I realize there are moral fundamentals and who we are cannot be separated from what we do. We live out what we believe for the most part but ethics and faith is not the same thing. If I want to see what faith looks like, shouldn’t I be looking at a life, instead of a doctrine? The thought also occurs that the life I should be looking at more then any other is the life of Christ. While the life of the struggeling saints provides a picture of holiness incomplete Jesus shows me what a truely human life looks like.

Thursday, March 09, 2006

This weekend I get to fish with my son. The only thing better then that would be my daughter being home so she could go to. I love being on the water but it’s always better when the kids are there.

The fishing forecast is good but the real joy will be found in the companionship. Two friends will be with us so you can bet on some friendly competition, a lot of smack talk, and a few practical jokes all surrounded by some really good food.
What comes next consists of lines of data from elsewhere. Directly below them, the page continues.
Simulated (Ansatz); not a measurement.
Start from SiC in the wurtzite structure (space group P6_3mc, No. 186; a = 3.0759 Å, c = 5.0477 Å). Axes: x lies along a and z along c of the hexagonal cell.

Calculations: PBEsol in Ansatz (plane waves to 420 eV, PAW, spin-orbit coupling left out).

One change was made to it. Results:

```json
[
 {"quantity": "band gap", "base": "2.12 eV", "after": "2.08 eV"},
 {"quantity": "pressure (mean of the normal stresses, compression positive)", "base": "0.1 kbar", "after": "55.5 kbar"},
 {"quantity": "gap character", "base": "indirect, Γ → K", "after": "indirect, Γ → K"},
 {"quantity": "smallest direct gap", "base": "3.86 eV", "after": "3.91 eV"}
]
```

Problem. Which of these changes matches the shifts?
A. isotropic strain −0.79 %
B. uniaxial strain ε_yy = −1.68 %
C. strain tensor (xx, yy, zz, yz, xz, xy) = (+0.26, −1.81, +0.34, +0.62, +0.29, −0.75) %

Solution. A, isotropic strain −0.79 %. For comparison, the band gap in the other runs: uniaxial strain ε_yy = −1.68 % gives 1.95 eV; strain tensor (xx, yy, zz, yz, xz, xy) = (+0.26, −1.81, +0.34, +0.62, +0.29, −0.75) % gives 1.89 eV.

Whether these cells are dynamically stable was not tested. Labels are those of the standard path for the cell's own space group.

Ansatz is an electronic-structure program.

As a Dad I would tell any one make sure you find something to do with those kids. Fishing is perfect if you have a boat because once that kid steps on the boat they can’t get away from you. Sooner or later they are going to open up and you’ll get a look at what’s happening in that brain of theirs.

I hope your spring break is great and you have a chance to spend time with the people who arte most important to you.

Wednesday, March 08, 2006

My life is a lot slower then it used to be. My kids are in college, which leaves time for my wife and I to do pretty much what we want. No more chasing kids to concerts and track meets. Don’t get me wrong, we had a lot of fun doing those things but life is a lot slower now because they are in the past. For the most part life moves at a comfortable pace that is until I read I Thess. 4:11,12. Paul calls me to make a quiet life my ambition. All of the sudden my life doesn’t seem quiet so calm when I think about these words. I push through writing sermons when I need to move slowly so I can hear God speak. I rush writing class material when I need to take my time and see where God is leading. While outside my life looks pretty calm and quiet, inside there is this constant hurry and push.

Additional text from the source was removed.